Her mother would carefully light the fire, remove the hot coals from the oven, and then use a soaked jute bag to preserve the heat after putting in a cake, chicken or what have you to be baked for hours. "I never ceased to be amazed over the special skills she and persons her age possessed to time the operation with such correctness," she says; "Whenever they decided that the pie was baked they were always perfectly right."
Black cake which is still considered by some as the most difficult cake to bake, used to come out near perfect. "You bet it was baked in the earthen oven in the countryside," Dundas says..
Now that she is a caterer she has one regret. She was deprived of the experience of preparing meals in the type of oven her parents used, because they switched to an Aga brand European iron stove that used wood when her time came to learn to cook.
Nevertheless, she delights in the fact that, "My love for cooking developed from my girlhood days; my mother loved to experiment, and I watched, tasted and learnt." She feels the one area of Christmas food preparation which has been revolutionized is the cooking means - gas stoves instead of the oval-shaped box or earthen oven. However, she adds, the menu has become more vared as well.
In the countryside the Christmas meal used to consist of rice - and in those days it was either plain, fried or cook-up rice - pepperpot, ham, chicken, roast pork, and ground provisions.
"The basic menu has not changed very much in that rice and meat were the dominant items. Today, however, we have various ways to prepare rice. We have the Rice Essequibo, Rice Demerara, Spanish rice, vegetable rice, and yellow rice."
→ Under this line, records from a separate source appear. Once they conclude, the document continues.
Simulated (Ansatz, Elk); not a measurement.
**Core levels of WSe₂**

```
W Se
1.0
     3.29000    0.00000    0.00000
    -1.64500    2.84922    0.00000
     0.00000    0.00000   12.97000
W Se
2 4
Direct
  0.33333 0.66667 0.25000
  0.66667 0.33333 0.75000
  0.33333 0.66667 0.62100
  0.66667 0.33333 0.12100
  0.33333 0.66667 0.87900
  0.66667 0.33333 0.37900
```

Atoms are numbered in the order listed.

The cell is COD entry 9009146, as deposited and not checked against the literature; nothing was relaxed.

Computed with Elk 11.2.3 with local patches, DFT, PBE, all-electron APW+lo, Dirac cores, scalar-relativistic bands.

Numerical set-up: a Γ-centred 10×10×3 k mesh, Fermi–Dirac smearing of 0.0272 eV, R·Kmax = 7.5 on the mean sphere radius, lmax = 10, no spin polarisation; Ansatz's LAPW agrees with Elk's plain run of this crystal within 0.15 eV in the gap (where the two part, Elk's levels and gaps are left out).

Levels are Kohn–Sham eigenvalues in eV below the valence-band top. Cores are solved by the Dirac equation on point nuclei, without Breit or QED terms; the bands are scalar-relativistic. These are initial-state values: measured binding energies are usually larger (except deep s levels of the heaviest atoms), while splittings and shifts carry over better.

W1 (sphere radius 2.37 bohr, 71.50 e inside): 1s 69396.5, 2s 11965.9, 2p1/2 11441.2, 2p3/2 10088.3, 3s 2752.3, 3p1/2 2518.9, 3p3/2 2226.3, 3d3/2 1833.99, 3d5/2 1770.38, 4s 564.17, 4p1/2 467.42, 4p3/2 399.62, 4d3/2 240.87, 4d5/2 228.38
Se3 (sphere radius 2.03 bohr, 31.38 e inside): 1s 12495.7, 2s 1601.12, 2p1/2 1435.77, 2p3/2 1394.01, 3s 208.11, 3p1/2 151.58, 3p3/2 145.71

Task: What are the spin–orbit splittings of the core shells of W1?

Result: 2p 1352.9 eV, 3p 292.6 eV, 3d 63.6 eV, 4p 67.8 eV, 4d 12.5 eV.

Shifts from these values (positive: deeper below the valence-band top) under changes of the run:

In the old days, according to Dundas, ham used to be imported and for weeks after purchase it would be left hanging in the kitchen in a black wrapper. "Perhaps our parents used to leave it there to tempt us. However, it all helped to tell the story that Christmas was nearby."
Of the home-made drinks from yesteryear she remembers several, with falernum being one of the more popular ones. This she recalls was made from lemon juice, and her mother would add egg white and high wine along with a sugar sling and allow it to set over a 21-day period.
"It becomes as clear as a rice wine," Dundas explains, and was very tasty. Tangerine liqueur, sorrel drink, ginger beer, mango fly and potato fly were among the others. "Today, people tend to go for the more exotic drinks imported in bottles, thus ignoring local products and local recipes that often could be more tasty and nutritious.
"Example, the general trend is for persons to prepare salad from imported potatoes, and my guests are always happy when I produce one from sweet potatoes, reinforced with brown sugar and other local produce which we call candy sweet potatoes."